Monday, Mar. 20, 1995

PROMISES TO KEEP

By KAREN TUMULTY WASHINGTON

Appearances can be deceiving. Week after week, the Republican revolution proceeded apace. Bill after bill barreled through the House of Representatives. The Republicans won easily. The most important votes weren't even close. Outside the House chamber, however, the picture was very different. Last week House Republicans were showing their first real signs of strain since their euphoric takeover in January. The media were filled with images of the President sharing tacos and corn nibblets with the clientele of an elementary-school cafeteria in Alexandria, Virginiad-a direct hit in the public relations war over Republican plans to curb the growth of the school-lunch program. Wounded Republicans cried foul, with Congressman John Boehner of Ohio declaring, "There is no tactic too shameless, too low or too outrageous for this White House." The G.O.P. was losing the food fight.

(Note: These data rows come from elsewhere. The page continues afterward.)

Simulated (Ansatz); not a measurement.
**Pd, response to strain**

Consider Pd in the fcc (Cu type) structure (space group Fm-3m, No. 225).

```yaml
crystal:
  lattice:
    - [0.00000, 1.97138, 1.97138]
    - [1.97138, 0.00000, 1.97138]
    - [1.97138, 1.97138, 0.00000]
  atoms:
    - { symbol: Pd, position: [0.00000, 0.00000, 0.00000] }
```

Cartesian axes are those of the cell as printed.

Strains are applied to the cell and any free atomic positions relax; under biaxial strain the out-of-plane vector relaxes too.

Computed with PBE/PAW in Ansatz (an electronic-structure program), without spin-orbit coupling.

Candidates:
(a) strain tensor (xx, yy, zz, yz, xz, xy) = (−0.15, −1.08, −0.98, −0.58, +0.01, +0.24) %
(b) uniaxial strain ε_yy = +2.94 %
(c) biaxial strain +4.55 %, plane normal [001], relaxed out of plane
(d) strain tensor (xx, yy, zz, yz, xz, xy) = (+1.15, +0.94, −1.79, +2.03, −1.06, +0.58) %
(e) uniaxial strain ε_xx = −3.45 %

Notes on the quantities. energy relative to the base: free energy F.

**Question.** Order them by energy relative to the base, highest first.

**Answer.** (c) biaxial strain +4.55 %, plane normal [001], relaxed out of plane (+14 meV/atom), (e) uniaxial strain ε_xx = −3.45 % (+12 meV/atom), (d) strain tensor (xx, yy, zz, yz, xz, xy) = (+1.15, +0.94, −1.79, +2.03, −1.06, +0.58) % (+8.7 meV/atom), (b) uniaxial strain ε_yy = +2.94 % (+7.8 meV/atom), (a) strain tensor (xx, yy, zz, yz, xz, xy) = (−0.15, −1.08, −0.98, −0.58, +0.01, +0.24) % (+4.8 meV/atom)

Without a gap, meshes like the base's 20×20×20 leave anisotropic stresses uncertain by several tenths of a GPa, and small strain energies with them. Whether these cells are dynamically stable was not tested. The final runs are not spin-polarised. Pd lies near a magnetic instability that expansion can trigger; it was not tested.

If Republicans failed to see that one coming, it is probably because they are so bleary-eyed these days. Having made it two-thirds of the way through their first-100-day agenda, the House is working longer hours than anyone can remember in the early part of a session. But now "they are hitting the wall that we knew they would hit," says congressional scholar Thomas Mann of the Brookings Institution. "The pace of this first 100 days is taking its toll on the Republicans. There's so much going on. They're struggling; they've exhausted themselves."

And for all that activity, there is yet precious little to show--at least in terms of laws on the books. The only provision of the Contract with America that has cleared both houses and been signed by Clinton is the one applying federal labor laws to Congress.

The major frustration is coming from the Senate, where even some Republicans view much of the contract with disdain. Henry Waxman, a liberal Democratic Congressman from California, smiles at the mention of that reviled institution (House members generally refer to it with scorn as the Other Body). "The Senate?" Waxman said. "A wonderful place. Very deliberative body. Thoughtful people." Fresh from defeating the balanced-budget amendment, Senate Democrats, backed by some Republicans, are preparing to dismantle the next item from the House G.O.P.'s contract: the line-item veto. Senate leaders hope to take it up this week, but the bill probably will have to be watered down before it even reaches the floor. Even when the Senate has passed a bill that the House has sent it, relations between the two chambers have not been easy. Late Friday, after wrangling for a full five weeks, a House-Senate conference committee finally reached an agreement on legislation that prevents Washington from imposing unfunded mandates on the states-but only after weakening the bill. Its proponents admit the measure would slow the pace of mandates, not end the practice altogether.

As hard as he fought to get into the Senate, Pennsylvania freshman Rick Santorum is exasperated at its ways and now finds himself looking wistfully at his former colleagues in the House. "The Senate as a body was designed to slow things down. I hear that all the time," the young conservative grumbles. "Fine. Deliberate-but act!" Santorum and Florida Republican Connie Mack forced a party caucus last week to consider stripping Appropriations chairman Mark Hatfield of his rank for having refused to cast the vote that could have passed the balanced-budget amendment. All they got for their effort was a promise to study ways of improving party discipline in the future.

Even in the House, things are likely to get markedly rougher for the Republicans in the next few weeks. In fact, G.O.P. leaders are probably facing their first defeat at the end of the month, when the House votes on congressional term limits-a concept wildly popular everywhere but on Capitol Hill. They had originally planned to take up the issue this week but postponed it after discovering that no fewer than nine different factions were battling over what form the constitutional amendment should take. And those were the people who support the idea.

Even House Speaker Newt Gingrich is showing the wear. Having been caught playing a little too loose with the facts in blaming the Democrats for all the ills of public schools and housing, he was reduced last week to carrying a stack of books--with selected passages duly page-marked with stick-on notes--into his daily press briefing to back up his contentions.

For the Republicans in the House, the past two months have been a frustrating lesson in the meaning of checks and balances. But even if they end up losing some of the big early battles, they insist that the war is only beginning. "Our term is two years, not 100 days," says G.O.P. freshman Roger Wicker of Mississippi. "The balanced-budget amendment and the line-item veto are means to an end, and that's federal-budget discipline. The real test of our victory will be where the deficit is at the end of that two-year period."